But then he just kept frightening the mainstream audience with unsolved child murders and funky terrorists...After Murder Park is amazing but i felt as if it was an expression of his disapointment with not making it through the mainstream...And then you have all the elements for a good ol' artiste maudit syndrome...

(If my english's too crappy or if i'm not funny enough, i might resort to smileys and txtspk.Or just the usual lurking.Don't wanna be a pain!)
 
 
Boboss
19:54 / 14.06.07
Your English is really good by the looks of things.
 
 
Old dear. Gin. Problems
(prev. Alex's Grandma)
21:10 / 14.06.07
Didn't our beloved Luke Haines try a little too hard to reach for the acknowledged cult status?

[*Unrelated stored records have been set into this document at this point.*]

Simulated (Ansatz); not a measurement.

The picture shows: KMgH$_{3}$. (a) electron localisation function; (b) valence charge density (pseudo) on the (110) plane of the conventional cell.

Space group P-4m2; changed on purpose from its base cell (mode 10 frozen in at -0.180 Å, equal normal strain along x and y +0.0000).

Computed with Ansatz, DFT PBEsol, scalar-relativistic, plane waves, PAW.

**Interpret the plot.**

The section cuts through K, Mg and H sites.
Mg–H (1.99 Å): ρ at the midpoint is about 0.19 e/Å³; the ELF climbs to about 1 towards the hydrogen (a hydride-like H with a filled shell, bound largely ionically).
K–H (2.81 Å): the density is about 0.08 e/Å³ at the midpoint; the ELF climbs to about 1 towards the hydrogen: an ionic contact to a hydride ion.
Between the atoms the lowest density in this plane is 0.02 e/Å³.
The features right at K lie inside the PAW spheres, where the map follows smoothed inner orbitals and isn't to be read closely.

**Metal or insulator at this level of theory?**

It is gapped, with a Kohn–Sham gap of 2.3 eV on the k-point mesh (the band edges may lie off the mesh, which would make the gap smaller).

I'm not sure if things were planned out to that extent (from what I remember, getting inro the charts was Black Box Recorder's raison d'etre, pretty much, or so they used to say interviews) but equally, I think it could be argued that Luke Haines was his own worst enemy for a lot of the Nineties. Stunts like allegedly breaking his ankles to avoid going on tour with The The were, while perhaps understandable, never going to make much sense to the wider record-buying public in the Britpop years. And then there was his habit of presenting himself as a much older man than he actually was, at a time the likes of Jarvis Cocker, Noel Gallagher and Bobby Gillespie, while never actually lying about their ages, seemed happy enough to play the Pop game, at least to the extent of not dressing up like curmudgeonly old buggers from the days of the Empire. But then again, a lot of this was probably driven by a genuine sense of rage on Haines' part - his image was basically a disaster, one that's really only starting to suit him now, in his late thirties, but could he have done any different? I'm prepared to believe that Nineties might have felt, at times, like this sort of malign entity that was out to get him personally, as thing after thing that he basically hated (Britart, Oasis, Tony Blair, etc) came to prominence, while his own star fell - for someone in a band that was initially lumped in with Suede and Pulp, that must have been a bit galling.

Though I don't suppose anyone should feel too sorry for him; he made a lot of great records, after all (which I think sold reasonably well - as far as I know he was never exactly starving in a garret) and he seems to be quite enjoying his status as a kind of literate, alt-rock Alf Garnett these days, performing residencies at the Edinburgh festival and so on, maybe planning an Auteurs comeback for when the time seems right, although he should possibly give this another few years.
 
 
Old dear. Gin. Problems
(prev. Alex's Grandma)
04:32 / 07.06.08
I've recently got back into 'Off My Rocker At The Art School Bop', which is to say, I'd lost my copy, and now I've found it, and I think Luke deserves the opportunity of turning down a minor British honorific for 'Leeds United' alone.
 
 
M.a.P
18:54 / 12.06.08
Hey the Luke Haines thread is back!
I didn't know about this but it will most certainly be good fun...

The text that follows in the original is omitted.